Hi, I am trying to test almost all GDS to select the best algorithm for every about 50 various target tasks of a customer like finding some activity patterns on internet.
Some tasks can be accomplished by the several algorithms separately with the different result or time to perform it.
Is there any comparison or report like that already tested on the same data with the different GDS algorithm to compare its quality and performance? Those kind of information would be very helpful even though I must test almost all GDS anyway to build application for each task.
For example I found NodeSimilarity makes very good result quickly to compare thousands set of some news content but it cannot be used to compare hundreds thousands of sentences since it takes forever on my best test machine(Ryzen 5950x 32 threads/128GB RAM) if I am not doing wrong.
I am sorry I cannot open more specific detail of the tasks since it is very confidential project.

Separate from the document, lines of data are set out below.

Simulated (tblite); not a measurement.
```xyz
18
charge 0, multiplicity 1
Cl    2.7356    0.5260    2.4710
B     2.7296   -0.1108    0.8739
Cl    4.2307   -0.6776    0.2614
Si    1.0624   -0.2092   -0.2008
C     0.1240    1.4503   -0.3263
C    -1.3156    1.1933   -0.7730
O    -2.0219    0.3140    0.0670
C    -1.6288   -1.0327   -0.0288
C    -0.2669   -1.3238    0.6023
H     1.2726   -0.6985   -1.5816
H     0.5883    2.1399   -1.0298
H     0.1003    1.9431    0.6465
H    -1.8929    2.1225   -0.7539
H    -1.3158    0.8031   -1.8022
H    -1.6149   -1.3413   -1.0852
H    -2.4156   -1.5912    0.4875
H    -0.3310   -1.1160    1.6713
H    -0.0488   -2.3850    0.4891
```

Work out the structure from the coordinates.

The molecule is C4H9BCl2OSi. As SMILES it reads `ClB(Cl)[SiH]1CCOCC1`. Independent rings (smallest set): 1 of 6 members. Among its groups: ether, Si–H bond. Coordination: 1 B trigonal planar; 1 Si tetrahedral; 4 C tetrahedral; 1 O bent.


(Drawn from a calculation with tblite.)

If you're looking for run time estimates, you can check out our configuration guide, which includes run times for certain algorithms on a specified graph (LDBC100, ~300M relationships, 1B nodes) and provides the hardware we used to generate the benchmarks. It also provides some guidance on optimizing performance. In general, though, you want to set concurrency as high as possible (EE has unlimited concurrency), and make use of parameters like degreeCutofftopK and topN when available.
"Quality" is a much more nuanced metric - it's going to depend strongly on the data sets you're running an algorithm on, and the problem at hand. Usually we recommend tuning your algo call on a subset of the data to make sure that your parameter combination is giving you sensible results, before running over the full dataset.